Monday, September 27, 2021

Who Gets the Credit?

 


Mark 9:38-50

Proper 21 / Year B

President Ronald Reagan kept a plague on his desk in the Oval Office with this inscription on it: “There is no limit to amount of good a man can do or where he can go if he does not mind who gets the credit.”  This quote, whose original source may have been Ralph Waldo Emerson, has inspired presidents, generals, and titans of industry.  The second rector I served as an assistant, who didn’t have a jealous bone in his body, embodied this wisdom.  He delighted in every accomplishment made by a person on his staff.  Surely you have known people like this in your life.

I appreciated his approach and did not take it for granted because the first priest I served was the exact opposite.  I came to realize if I did something well-received by the parish on a Sunday I was going to be taken to the woodshed over another matter by the following Wednesday.  It is such an interesting (and perplexing) mindset: What lifts you up diminishes me and in order for me to be built up you must be torn down.  John the Baptist famously said of his role, “I must decrease that Jesus might increase.”  Well, this was the reverse of that: “I can only increase if you decrease.”  Sadly, I suspect each of us has had to deal with a person or two who operated in life like this.

More and more, it seems to me our national political debate is about who should get the credit for something that goes well and who should take the blame for something that does not.  If that plaque on Reagan’s desk was right, does it follow there is a limited amount of good you can do if you constantly argue about who deserves the credit?  At the very least I think explains in part the gridlock paralyzing our country’s elected officials. 

Two of this morning’s readings remind us this dynamic neither is new nor unique.  Our first reading finds Moses overwhelmed by the task of meeting the needs of the people as they languished in the wilderness.  God instructs him to select seventy individuals – elders and leaders of the people – and have them gather in the tent used for worship.  In this setting God takes some of the spirit placed on Moses and transfers it to the larger group, which they manifest initially through the act of prophecy. 

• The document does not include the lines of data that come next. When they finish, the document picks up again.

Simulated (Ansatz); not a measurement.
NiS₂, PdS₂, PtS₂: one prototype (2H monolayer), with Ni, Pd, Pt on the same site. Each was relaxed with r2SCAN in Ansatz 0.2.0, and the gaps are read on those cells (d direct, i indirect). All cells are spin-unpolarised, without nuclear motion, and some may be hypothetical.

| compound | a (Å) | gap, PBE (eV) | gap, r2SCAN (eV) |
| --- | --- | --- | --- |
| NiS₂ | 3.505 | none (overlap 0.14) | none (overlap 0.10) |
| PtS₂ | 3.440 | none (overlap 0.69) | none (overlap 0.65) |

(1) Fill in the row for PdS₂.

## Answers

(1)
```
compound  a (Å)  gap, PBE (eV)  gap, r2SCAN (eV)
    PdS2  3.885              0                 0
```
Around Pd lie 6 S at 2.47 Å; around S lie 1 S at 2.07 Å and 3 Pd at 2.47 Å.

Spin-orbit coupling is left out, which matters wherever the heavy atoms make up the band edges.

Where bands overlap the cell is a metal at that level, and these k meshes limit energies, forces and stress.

All is well and good until two people not a part of the seventy – Eldad and Medad – begin to prophecy out in the camp.  Who do you think is going to get the ‘credit’: those officially ‘sanctioned’ who did their prophecy in the privacy of the tent or the two upstarts carrying on in public?   “Moses, stop them!”  His response: “Why are you jealous for me.  I wish all God’s people were prophets.”  Moses does not feel diminished as Eldad and Medad are celebrated because he recognizes everyone benefits from the fruit of their ministry… and isn’t this the goal.  There is no limit to the amount of good a person can do if you don’t care who gets the credit.

A similar dynamic plays itself out in the Gospel reading when the disciple John (who is a part of Jesus’ close inner circle) alerts his master someone outside their group is invoking his name to cast out demons.  “We tried to stop him,” John reports, “because he was not following us.”  Jesus, in no uncertain terms, rebukes John for trying to hinder a person seeking to do good.  And then, in his teaching on this matter, Jesus concludes by saying “Have salt in yourselves, and be at peace with one another.” 

At least one scholar calls this the most ‘enigmatic’ of Jesus’ expressions, but, given the context, I think it makes perfect sense.  Salt had many purposes in ancient Palestine.  Its most important involved its ability to draw out the blood in meat, thereby preserving the meat for an extended period of time.  When Jesus says, “Have salt in yourselves,” he is saying have confidence in yourself, recognize your purpose, and value your contribution.  Know who you are, believe in what you do, and understand you add something significant to the greater whole.  No one else’s success can change this.  Have salt in yourself.  You are necessary and what you contribute is enough.

And when you have this kind of salt in yourself you can be at peace with one another because their success will not threaten you and how you see yourself.  You can celebrate the achievements of others without being threatened or jealous.  You will be grateful every time the community is blessed – even and especially if you are not the source of its blessing – because your ultimate goal and highest good is to have the community be blessed and you know you can’t do it alone. 

I think one of the real strengths of St. Paul’s is how so many people contribute to who we are what we do and no one is competing for the credit.  Each of you has salt in yourself and is at peace with everyone else.  Again, don’t underestimate the value of this because I have served in parishes where the desire for credit was immense and the need to assign blame almost unbearable.  Still, there is no telling how much good a parish do and how far it can go when its members don’t care who gets the credit.